“We had saved a little money with which we paid for the lot and put $1000 down on the house. I had $500 which I planned to use for carpeting but changed my mind when we decided to go on and put in a permanent stairway so that we could finish the upstairs later on, a decision we were always glad we made. We did not have the money for carpeting or draperies or any other extras. We knew when we built the house that we wanted to eventually add a back porch, so two years after we built we added the screened porch on the back of the house, taking out a home improvment loan for three years.
“During the 60s we finished the upstairs. Russell had gotten some cypress lumber from houses his brother, Rudy, had torn down on a place he and their brother Bailey were farming, cleaned it up and used it and some beaded ceiling from the same houses to finish the upstairs. Mr. S.G. Beaman, our neighbor and contractor, along with Griff, a Negro carpenter who had worked on our house, did the upstairs work with Russell giving instructions from the sidelines. Again we could not afford to put any carpeting down at first and just had plywood floors until I won $400 in a drawing a Liberty Cash Grocery, which was used for carpet for the upstairs big room and a vinyl floor in the back hall.”
I thought it was the biggest house in Greenwood, but it really wasn’t very large at all. Just ingenious. After Sara died, I found the magazine with the house plan that she based 409 East Adams on, along with the alterations that she made so it would be just what she wanted. She should have been an architect. That house is so quaint and so functional and so solid that it could have been replicated over and over again, but so far as I know, there’s only one. I have always been rather uneasy in neighborhoods where every house has the same floor plans and you have to plant bushes or use an odd paint color to find your way home.

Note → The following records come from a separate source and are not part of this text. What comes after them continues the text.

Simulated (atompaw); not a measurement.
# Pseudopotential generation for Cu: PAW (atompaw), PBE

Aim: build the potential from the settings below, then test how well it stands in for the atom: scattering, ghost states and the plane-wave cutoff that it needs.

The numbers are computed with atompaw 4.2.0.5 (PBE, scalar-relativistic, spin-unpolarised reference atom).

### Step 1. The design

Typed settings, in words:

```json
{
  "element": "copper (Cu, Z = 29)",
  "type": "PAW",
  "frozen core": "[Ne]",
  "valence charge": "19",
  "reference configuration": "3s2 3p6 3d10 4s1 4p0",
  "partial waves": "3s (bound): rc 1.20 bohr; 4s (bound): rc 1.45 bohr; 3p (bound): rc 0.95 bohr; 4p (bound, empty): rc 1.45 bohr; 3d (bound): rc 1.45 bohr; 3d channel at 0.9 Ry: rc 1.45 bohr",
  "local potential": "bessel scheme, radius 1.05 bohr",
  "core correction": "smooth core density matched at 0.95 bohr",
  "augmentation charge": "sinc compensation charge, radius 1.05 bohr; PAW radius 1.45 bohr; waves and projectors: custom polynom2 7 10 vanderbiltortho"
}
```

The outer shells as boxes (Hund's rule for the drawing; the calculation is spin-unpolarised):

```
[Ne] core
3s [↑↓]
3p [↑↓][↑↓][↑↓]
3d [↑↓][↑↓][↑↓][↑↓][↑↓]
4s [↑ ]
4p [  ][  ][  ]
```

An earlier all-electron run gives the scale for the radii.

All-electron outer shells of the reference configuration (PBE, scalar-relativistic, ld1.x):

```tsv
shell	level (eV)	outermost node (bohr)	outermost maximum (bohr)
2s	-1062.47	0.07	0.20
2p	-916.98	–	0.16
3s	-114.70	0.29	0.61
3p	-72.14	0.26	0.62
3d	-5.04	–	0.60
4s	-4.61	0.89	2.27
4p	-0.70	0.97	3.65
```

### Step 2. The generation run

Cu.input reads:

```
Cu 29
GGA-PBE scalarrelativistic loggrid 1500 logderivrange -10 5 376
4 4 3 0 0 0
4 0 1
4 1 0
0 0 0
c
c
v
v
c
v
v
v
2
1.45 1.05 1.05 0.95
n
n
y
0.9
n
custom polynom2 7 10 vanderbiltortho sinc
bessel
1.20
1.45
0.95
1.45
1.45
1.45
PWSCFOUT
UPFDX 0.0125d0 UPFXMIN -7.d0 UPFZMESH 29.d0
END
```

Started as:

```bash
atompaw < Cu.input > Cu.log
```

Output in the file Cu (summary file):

So many of the details in Sara and Russell’s house were reflections of her years living in the Stott home on East Washington. There is a huge living room, because she loved parties and family and wanted her home to be the center of every holiday. And that’s just what happened. There are no rooms which can only be accessed through another room, so there’s lots of privacy. After you’ve shared a bedroom with your mother and three siblings, that’s a must. And the “permanent stairway.” She was always inordinately proud of that staircase for some reason. I guess for her, that sturdy set of steps represented success and stability and all that a house should be, and she utilized them for overflow Christmas and Halloween decorations and lined them with family photographs.
Russell, I suspect, bowed to her every wish in 1950, staying out of the way and letting her call the shots. But the back porch was his domain, and he did much of his paperwork out there when the weather was nice. He would sit at the far end with a transistor radio to listen to Ole Miss football games, and I well remember the night games, when you could see the red glow of his cigarette as the second half stretched into the evening. You could go crawl up in his lap but you couldn’t talk during the ballgames. I inherited that quirk: If you want to really get on my nerves, try talking to me during an Ole Miss game. I’ll be rude. Learned it from my daddy.
Sara all but lived on the porch, as well, doing her sewing and writing and watching through the hedges to see who was walking by. She had been raised with the Stott’s famous front porch, and this screened-in room was our version of that ringside perch on the world. It was the very best part of the house.
The upstairs’ project is dim in my memory, although it must have been around 1964, because I remember Russell banning me and my Beatles’ records to the unfinished rooms on the second floor. Sylvester Beaman was my surrogate grandfather (along with Roy Stott), a gruff old gentleman with tremendous building talent and a heart of gold. He always smelled vaguely like sawdust and he could create the most wondrous things in his garage. He and Griff created two magical bedrooms and a tiny bathroom upstairs, leaving oddly shaped attics and hiding places that were a child’s delight. Cathy immediately moved up to her new bedroom but I never left the safety of our downstairs bedroom. My Aunt Mamie had convinced me that there was a German ghost named Clyde on the loose up there, and until the day I turned the house keys over to new owners, I was a bit uneasy being in the attic by myself.